The day was primed for severe weather as plenty of heat and humidity poured into the area in the wake of a retreating dry line. By the afternoon hours the first supercell of the day formed in the southwest panhandle near Friona pounding the city (and us!) with golfball to tennis ball hail.  This storm quickly died out as another supercell formed in western Deaf Smith county near Bootleg. This storm quickly produced a rope tornado, then baseball hail that did significant damage to our stormchase van.

This storm started moving very slowly to the northeast as the third and most powerful supercell of the day formed along the Texas/New Mexico state line north of Farwell. This storm quickly intensified and started producing tornadoes in west central Deaf Smith county. As the storm continued to intensify it made a right turn and started moving due east towards the Amarillo metro area.

I typically do not chase tornadic storms after dark but this was a very special case as a populated area was being threatened. At this point I positioned myself west of Amarillo on Arnot road where I had a very good look at the wall cloud. Within a few minutes of setting up I observed a very distinct funnel cloud hanging down from the storm just south of Bushland.  After a few minutes this funnel dissipated and about ten minutes later another funnel cloud formed and lasted for about two minutes before dissappearing.

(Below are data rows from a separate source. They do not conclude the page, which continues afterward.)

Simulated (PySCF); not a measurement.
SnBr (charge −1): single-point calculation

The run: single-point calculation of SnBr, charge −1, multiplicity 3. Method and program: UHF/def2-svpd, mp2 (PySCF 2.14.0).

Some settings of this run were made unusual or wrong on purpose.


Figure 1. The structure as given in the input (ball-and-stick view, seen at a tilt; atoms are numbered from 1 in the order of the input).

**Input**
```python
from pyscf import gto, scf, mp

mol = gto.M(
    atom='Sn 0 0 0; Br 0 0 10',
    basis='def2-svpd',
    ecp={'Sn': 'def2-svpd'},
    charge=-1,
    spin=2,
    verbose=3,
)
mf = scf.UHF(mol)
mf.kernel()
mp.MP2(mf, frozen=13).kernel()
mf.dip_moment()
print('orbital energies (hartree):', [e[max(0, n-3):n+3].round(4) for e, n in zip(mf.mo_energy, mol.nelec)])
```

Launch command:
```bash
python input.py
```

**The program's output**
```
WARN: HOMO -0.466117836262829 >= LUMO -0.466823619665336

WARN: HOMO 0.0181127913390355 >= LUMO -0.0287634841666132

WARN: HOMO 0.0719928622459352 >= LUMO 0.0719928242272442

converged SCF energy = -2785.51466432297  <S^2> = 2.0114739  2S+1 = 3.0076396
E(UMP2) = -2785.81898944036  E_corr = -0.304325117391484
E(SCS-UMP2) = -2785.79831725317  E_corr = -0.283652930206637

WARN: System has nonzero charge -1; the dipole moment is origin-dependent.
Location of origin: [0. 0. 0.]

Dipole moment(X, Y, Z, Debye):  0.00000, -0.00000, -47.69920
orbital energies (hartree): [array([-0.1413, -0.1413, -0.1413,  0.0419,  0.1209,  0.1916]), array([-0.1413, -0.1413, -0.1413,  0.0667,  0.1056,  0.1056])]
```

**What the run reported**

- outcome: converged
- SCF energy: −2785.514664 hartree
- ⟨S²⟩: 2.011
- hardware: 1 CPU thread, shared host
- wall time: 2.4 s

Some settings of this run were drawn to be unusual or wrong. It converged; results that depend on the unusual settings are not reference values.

This is when I repositioned to I-40 and the mall. Looking off to the west I could see many low hanging clouds associated with the cold wind rushing out from the storm and I could also hear the roar of the large hail as it was moving into the west side of town. Studying the clouds closely I could not see any more rotation from my vantage point. As I continued to stay ahead of the storm I could easily keep an eye on almost the entire leading edge of the storm as it moved across the city. All the low hanging clouds that I could see were outflow driven; this means the clouds were forming on the rain cooled air and were being sucked up into the updraft. When this happens it is a good indicator that the tornado potential is rapidly falling off. This also means that the storm is becoming much more of a wind and hail threat along with the potential for flooding.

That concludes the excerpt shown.